Now you get to prep for a rant... a respectful rant, of course.
I haven't bothered looking into pkgens training methods but from previous posts in this thread it seems to be "pointless conditioning" or something to that extent. In Australia, we do a lot of conditioning and depending on the individual, strength training. I've watched the progression of my community and it seems this "pointless conditioning" has some merit. The leaders and students of the community continue to see gains (in terms of power) through repetition (whether it be a series of challenging plyos or simple pistol squats). Correct me if I'm wrong, but it looks like most people in the American parkour community are training for power and only power.
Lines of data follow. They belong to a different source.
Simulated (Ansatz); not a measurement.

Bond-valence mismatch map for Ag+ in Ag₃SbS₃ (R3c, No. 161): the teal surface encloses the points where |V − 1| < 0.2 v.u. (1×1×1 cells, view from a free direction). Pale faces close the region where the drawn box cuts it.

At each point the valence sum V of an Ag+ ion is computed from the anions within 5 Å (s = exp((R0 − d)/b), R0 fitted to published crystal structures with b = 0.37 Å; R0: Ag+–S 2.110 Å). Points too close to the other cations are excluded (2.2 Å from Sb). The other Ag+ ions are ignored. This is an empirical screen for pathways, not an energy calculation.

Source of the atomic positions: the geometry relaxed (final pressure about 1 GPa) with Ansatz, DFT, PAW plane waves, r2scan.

I don't like the words "you're wrong", so I will put it this way - you have the wrong impression of how people in the American parkour community train - and how the American parkour community PROMOTES that one should train.
Firstly, the "gains" you are seeing from the "conditioning" you are doing is due to the fact that people who are untrained (that is, dont or never have followed a training program) seem to gain strength very quickly because of neurological adaptation and motor learning. This only gets you so far, but to the average joe this seems terrific. Once you get to a certain point though, supplementing your sport training (parkour outings, lets say) with S&C (stands for strength and conditioning) is going to help you much more than randomly jumping around. After all, by that stage, you have probably executed 10s of thousands of jumps, but still haven't worked on the strength you need to progress beyond that.
Secondly - I think you are defining "conditioning" wrong. The conditioning in S&C means the act of preparing your body for an event or force or situation. Conditioning means to change your body in some way. PKGen promotes what I call "pointless conditioning" because the exercises that they call "conditioning" do not prepare the body in the way that they are saying it does. In fact, it makes it more vulnerable to injury. Any orthopedic, personal trainer or experienced intellectual trainee will (and should) tell you that. Now, don't get me wrong, I am not saying that these professionals are some sort of end-all, but to ignore this and think that jumping up and down for 45 minutes straight is somehow helping your vertical leap is laughable and irresponsible.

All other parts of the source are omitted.